Chiwetel Ejiofor stars in “The Man Who Fell to Earth” as Faraday, an alien who shows up in New Mexico on a mission that will help save his home planet. He needs the help of a former MIT scientist named Justin Falls (Naomie Harris), who now takes care of her ailing father Josiah, illegally procuring painkillers for him, and her daughter Molly (Annelle Olaleye). Justin previously pursued a new energy source idea that could help save the world, but was shot down when she didn't get it entirely right. But here comes Faraday, initially naked and barely without a sense of how to talk to humans, guzzling water. He has arrived on Earth knowing that she can help him, and that she will eventually understand that the desert-like conditions that have destroyed his planet will—not could—also happen here. 

Faraday makes a few stops in the journey, like reaching a certain transmission spot in New Mexico that turns out to be the center of a tornado, and later to a tech empire called Origin in Seattle. An introducing scene in episode one shows us Faraday from a podium, as a massive tech guru with a sold-out crowd, ready to unleash a world-changing energy source. We know that he achieves success more or less, and that this is his life-story. The framing device slightly takes away from the story’s overall “save two worlds” tension, even though we know mastering technology is par for the course for the gist of a “Man Who Fell to Earth” story. 

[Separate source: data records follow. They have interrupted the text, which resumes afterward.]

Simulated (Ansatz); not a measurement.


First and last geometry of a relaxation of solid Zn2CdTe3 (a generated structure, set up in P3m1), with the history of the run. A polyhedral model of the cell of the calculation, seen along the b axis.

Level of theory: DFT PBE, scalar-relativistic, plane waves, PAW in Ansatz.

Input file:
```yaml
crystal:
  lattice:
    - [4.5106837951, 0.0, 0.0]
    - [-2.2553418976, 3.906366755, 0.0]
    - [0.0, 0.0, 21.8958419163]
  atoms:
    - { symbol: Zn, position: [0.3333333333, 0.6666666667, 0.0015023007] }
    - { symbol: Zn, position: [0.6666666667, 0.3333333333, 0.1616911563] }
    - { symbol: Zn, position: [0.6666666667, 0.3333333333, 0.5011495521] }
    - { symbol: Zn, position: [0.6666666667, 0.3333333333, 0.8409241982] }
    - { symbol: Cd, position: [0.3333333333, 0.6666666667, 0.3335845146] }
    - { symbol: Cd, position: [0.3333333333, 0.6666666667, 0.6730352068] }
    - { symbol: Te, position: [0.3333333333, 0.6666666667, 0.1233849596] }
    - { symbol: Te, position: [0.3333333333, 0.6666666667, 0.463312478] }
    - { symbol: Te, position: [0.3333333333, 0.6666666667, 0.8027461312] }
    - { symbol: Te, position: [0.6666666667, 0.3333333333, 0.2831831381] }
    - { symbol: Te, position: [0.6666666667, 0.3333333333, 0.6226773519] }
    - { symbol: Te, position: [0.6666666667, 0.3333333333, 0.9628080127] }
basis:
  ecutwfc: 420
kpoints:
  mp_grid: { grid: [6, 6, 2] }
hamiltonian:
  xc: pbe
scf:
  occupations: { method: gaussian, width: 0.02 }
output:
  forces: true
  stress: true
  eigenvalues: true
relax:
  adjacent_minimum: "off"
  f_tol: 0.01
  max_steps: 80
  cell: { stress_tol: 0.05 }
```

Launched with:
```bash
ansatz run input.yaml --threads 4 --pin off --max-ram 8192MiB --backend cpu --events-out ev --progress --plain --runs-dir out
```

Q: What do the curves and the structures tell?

Meanwhile, Jimmi Simpson’s CIA agent Spencer Clay catches wind of these strange activities happening in New Mexico, especially after a tornado comes with a strange signal that hasn’t been seen in four decades. Hyper-focused and with an uncertain moral compass, he becomes fixated on understanding the transmission, and he starts to uncover more about the legacy of former tech guru Thomas Newton and his company World Enterprises.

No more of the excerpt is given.